Shaab Shear East & Al Kahfain
This is a slightly crescent shaped reef stretching on an east-west axis where dives are made on both ends. To the north of the reef the wreck after Al Kahfain, a 115m long 6000 ton Ro-Ro car- and passenger ferry, built by Camell Laird in 1967 at Birkenhead for the Belfast Steamship Co Ltd. Her final voyage started Nov 22nd 2005 when Al Kahfain left Hurghada heading for Jeddah. At Shedwan Island a fire started in the engine room and spread up through the superstructure. The crew abandoned ship and was picked up by passing vessels. One crewman was injured but the total number of crew; 58, survived.
There was an attempt to tow Al Kahfain to safety but she capsized and drifted all the way to Shaab Sheer where she sank and is now resting on her starboard side on a narrow shelf at a depth of 25 metres, accumulating to the increasing list of large ferry wrecks in the area.
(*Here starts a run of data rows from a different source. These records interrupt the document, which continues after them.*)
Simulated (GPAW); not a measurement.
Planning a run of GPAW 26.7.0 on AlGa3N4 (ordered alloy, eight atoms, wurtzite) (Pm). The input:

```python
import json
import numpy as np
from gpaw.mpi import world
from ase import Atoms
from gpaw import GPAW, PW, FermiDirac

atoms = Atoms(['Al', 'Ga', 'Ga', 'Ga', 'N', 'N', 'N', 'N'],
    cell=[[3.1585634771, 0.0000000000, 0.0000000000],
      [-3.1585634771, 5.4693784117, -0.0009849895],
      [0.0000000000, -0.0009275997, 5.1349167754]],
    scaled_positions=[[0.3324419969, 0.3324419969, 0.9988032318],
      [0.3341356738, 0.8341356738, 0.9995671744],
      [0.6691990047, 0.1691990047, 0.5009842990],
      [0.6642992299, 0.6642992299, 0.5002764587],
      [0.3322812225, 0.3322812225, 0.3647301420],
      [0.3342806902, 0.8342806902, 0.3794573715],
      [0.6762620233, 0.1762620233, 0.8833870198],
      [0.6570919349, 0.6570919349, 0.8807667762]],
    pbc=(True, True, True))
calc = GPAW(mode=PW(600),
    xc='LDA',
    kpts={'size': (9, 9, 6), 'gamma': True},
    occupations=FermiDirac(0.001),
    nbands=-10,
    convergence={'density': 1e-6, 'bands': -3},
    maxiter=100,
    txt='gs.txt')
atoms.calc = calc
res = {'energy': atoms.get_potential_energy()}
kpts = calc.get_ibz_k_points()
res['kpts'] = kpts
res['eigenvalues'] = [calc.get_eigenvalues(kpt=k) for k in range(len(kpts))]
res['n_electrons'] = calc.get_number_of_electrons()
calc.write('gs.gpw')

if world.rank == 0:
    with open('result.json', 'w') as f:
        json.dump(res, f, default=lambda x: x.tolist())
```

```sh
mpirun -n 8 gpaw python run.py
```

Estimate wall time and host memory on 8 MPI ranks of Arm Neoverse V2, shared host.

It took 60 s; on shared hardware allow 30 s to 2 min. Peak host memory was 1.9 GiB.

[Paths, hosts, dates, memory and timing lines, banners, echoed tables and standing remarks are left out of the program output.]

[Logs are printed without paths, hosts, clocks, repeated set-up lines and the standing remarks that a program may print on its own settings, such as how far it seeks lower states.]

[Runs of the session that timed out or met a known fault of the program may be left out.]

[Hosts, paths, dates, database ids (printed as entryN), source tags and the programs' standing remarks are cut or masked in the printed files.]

You need good conditions to dive the Al Kahfain. The site is exposed to wind and waves that sometimes make it impossible to get the Zodiac all the way to the wreck. On a good day it’s an easy dive though, and you are likely to make it all the way back to the mooring on the south side. Roll in at the bow section of the wreck and you descend above the keel as the wreck is resting more or less upside down. However, the hull has split along the waterline and the portside is bent out in a bizarre angle. It is possible to penetrate all along the wreck but the superstructure is collapsing and the walls crinkle, which is not giving a perfectly stable impression. The funnel is submerged in the bottom and davits are scattered all over the seabed. Just before you reach the stern with the huge “backdoor”, the hull has split in two leaving a gap between the stern and the rest of the wreck. This area is unstable and you can hear metal squeaking as the two parts of the wreck grind against each other. Stay way cleat of narrow passages and sharp edges! When you’re done with your wreck exploration, you continue east with the reef on your right shoulder. As you arrive at the corner of the reef you find yourself swimming over a stunning coral garden that cascades down from the shallows to the seabed at around 16 metres. Huge dome corals form a slant that you follow around to the south side. Here you check your air and chose to either take the short cut through the lovely channel or the slightly longer stretch around the pinnacles.